On Wed, May 14, 2025 at 02:03:31AM +0200, Mateusz Guzik wrote:
> On Wed, May 14, 2025 at 12:17 AM Eric W. Biederman
> <ebiederm@xmission.com> wrote:
> >
> > Jann Horn <jannh@google.com> writes:
> >
> > > On Tue, May 13, 2025 at 10:57 PM Kees Cook <kees@kernel.org> wrote:
> > >> On May 13, 2025 6:05:45 AM PDT, Mateusz Guzik <mjguzik@gmail.com> wrote:
> > >> >Here is my proposal: *deny* exec of suid/sgid binaries if fs_struct is
> > >> >shared. This will have to be checked for after the execing proc becomes
> > >> >single-threaded ofc.
> > >>
> > >> Unfortunately the above Chrome helper is setuid and uses CLONE_FS.
> > >
> > > Chrome first launches a setuid helper, and then the setuid helper does
> > > CLONE_FS. Mateusz's proposal would not impact this usecase.
> > >
> > > Mateusz is proposing to block the case where a process first does
> > > CLONE_FS, and *then* one of the processes sharing the fs_struct does a
> > > setuid execve(). Linux already downgrades such an execve() to be
> > > non-setuid, which probably means anyone trying to do this will get
> > > hard-to-understand problems. Mateusz' proposal would just turn this
> > > hard-to-debug edgecase, which already doesn't really work, into a
> > > clean error; I think that is a nice improvement even just from the
> > > UAPI standpoint.
> > >
> > > If this change makes it possible to clean up the kernel code a bit, even better.
> >
> > What has brought this to everyone's attention just now?  This is
> > the second mention of this code path I have seen this week.
> >
> 
> There is a syzkaller report concerning ->in_exec handling, for example:
> https://lore.kernel.org/all/67dc67f0.050a0220.25ae54.001f.GAE@google.com/#t
>
> [...]
> > It looks like most of the lsm's also test bprm->unsafe.
> >
> > So I imagine someone could very carefully separate the non-ptrace case
> > from the ptrace case but *shrug*.
> >
> > Perhaps:
> >
> >         if ((is_setid || __cap_gained(permitted, new_old)) &&
> >             ((bprm->unsafe & ~LSM_UNSAFE_PTRACE) ||
> >              !ptracer_capable(current, new->user_ns))) {
> > +               if (!(bprm->unsafe & LSM_UNSAFE_PTRACE)) {
> > +                       return -EPERM;
> > +               }
> >                 /* downgrade; they get no more than they had, and maybe less */
> >                 if (!ns_capable(new->user_ns, CAP_SETUID) ||
> >                     (bprm->unsafe & LSM_UNSAFE_NO_NEW_PRIVS)) {
> >                         new->euid = new->uid;
> >                         new->egid = new->gid;
> >                 }
> >                 new->cap_permitted = cap_intersect(new->cap_permitted,
> >                                                    old->cap_permitted);
> >          }
> >
> > If that is what you want that doesn't look to scary.  I don't think
> > it simplifies anything about fs->in_exec.  As fs->in_exec is set when
> > the processing calling exec is the only process that owns the fs_struct.
> > With fs->in_exec just being a flag that doesn't allow another thread
> > to call fork and start sharing the fs_struct during exec.
> >
> > *Shrug*
> >
> > I don't see why anyone would care.  It is just a very silly corner case.
> 
> Well I don't see how ptrace factors into any of this, apart from being
> a different case of ignoring suid/sgid.
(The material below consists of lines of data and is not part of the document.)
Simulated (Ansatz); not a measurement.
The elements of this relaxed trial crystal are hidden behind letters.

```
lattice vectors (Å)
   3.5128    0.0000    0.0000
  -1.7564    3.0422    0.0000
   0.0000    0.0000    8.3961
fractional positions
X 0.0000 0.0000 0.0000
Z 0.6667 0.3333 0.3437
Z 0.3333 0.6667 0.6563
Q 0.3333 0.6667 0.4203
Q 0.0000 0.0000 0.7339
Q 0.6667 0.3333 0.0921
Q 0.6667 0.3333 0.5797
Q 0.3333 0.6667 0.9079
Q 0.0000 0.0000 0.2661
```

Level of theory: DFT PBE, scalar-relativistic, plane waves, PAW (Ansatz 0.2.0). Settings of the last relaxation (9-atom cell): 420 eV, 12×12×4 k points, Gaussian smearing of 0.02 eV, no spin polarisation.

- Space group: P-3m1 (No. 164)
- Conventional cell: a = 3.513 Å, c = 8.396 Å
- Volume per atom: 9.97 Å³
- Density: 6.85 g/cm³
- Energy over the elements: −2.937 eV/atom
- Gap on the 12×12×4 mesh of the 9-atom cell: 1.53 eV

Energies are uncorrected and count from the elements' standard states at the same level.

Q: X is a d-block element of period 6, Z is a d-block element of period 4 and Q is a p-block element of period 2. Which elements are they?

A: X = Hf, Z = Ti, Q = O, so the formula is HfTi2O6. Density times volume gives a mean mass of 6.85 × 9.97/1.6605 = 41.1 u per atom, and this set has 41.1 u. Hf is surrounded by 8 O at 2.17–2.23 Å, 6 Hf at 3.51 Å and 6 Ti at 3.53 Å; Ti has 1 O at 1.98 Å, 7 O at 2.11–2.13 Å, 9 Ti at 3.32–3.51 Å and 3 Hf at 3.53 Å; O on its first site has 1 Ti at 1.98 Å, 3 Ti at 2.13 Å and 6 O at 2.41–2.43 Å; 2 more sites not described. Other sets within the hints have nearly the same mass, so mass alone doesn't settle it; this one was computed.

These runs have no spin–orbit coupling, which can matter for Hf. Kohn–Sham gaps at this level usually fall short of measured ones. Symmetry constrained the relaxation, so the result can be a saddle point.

I actually think we might want to expand the above bit of logic to use
an explicit tests of each LSM_UNSAFE case -- the merged
logic is very difficult to read currently. Totally untested expansion,
if I'm reading everything correctly:

	if (bprm->unsafe &&
	    (is_setid || __cap_gained(permitted, new_old))) {
		bool limit_caps = false;
		bool strip_eid = false;
		unsigned int unsafe = bprm->unsafe;
		/* Check each bit */

		if (unsafe & LSM_UNSAFE_PTRACE) {
			if (!ptracer_capable(current, new->user_ns))
				limit_caps = true;
			unsafe &= ~LSM_UNSAFE_PTRACE;
		}
		if (unsafe & LSM_UNSAFE_SHARE) {
			limit_caps = true;
			if (!ns_capable(new->user_ns, CAP_SETUID))
				strip_eid = true;
			unsafe &= ~LSM_UNSAFE_SHARE;
		}
		if (unsafe & LSM_UNSAFE_NO_NEW_PRIVS) {
			limit_caps = true;
			if (!ns_capable(new->user_ns, CAP_SETUID))
				strip_eid = true;
			unsafe &= ~LSM_UNSAFE_NO_NEW_PRIVS;
		}

		if (WARN(unsafe, "Unhandled LSM_UNSAFE flag: %u?!\n", unsafe))
			return -EINVAL;

		if (limit_caps) {
			new->cap_permitted = cap_intersect(new->cap_permitted,
							   old->cap_permitted);
		}
		if (strip_eid) {
			new->euid = new->uid;
			new->egid = new->gid;
		}
	}

> I can agree the suid/sgid situation vs CLONE_FS is a silly corner
> case, but one which needs to be handled for security reasons and which
> currently has weirdly convoluted code to do it.
> 
> The intent behind my proposal is very much to get the crapper out of
> the way in a future-proof and simple manner.
> 
> In check_unsafe_exec() you can find a nasty loop over threads in the
> group to find out if the fs struct is used by anyone outside of said
> group. Since fs struct users are not explicitly tracked and any of
> them can have different creds than the current thread, the kernel opts
> to ignore suid/sgid if there are extra users found (for security
> reasons). The loop depends on no new threads showing up as the list is
> being walked, to that end copy_fs() can transiently return an error if
> it spots ->in_exec.
> 
> The >in_exec field is used as a boolean/flag, but parallel execs using
> the same fs struct from different thread groups don't look serialized.
> This is supposed to be fine as in this case ->in_exec is not getting
> set to begin with, but it gets unconditionally unset on all execs.
> 
> And so on. It's all weird af.

100% :)


-- 
Kees Cook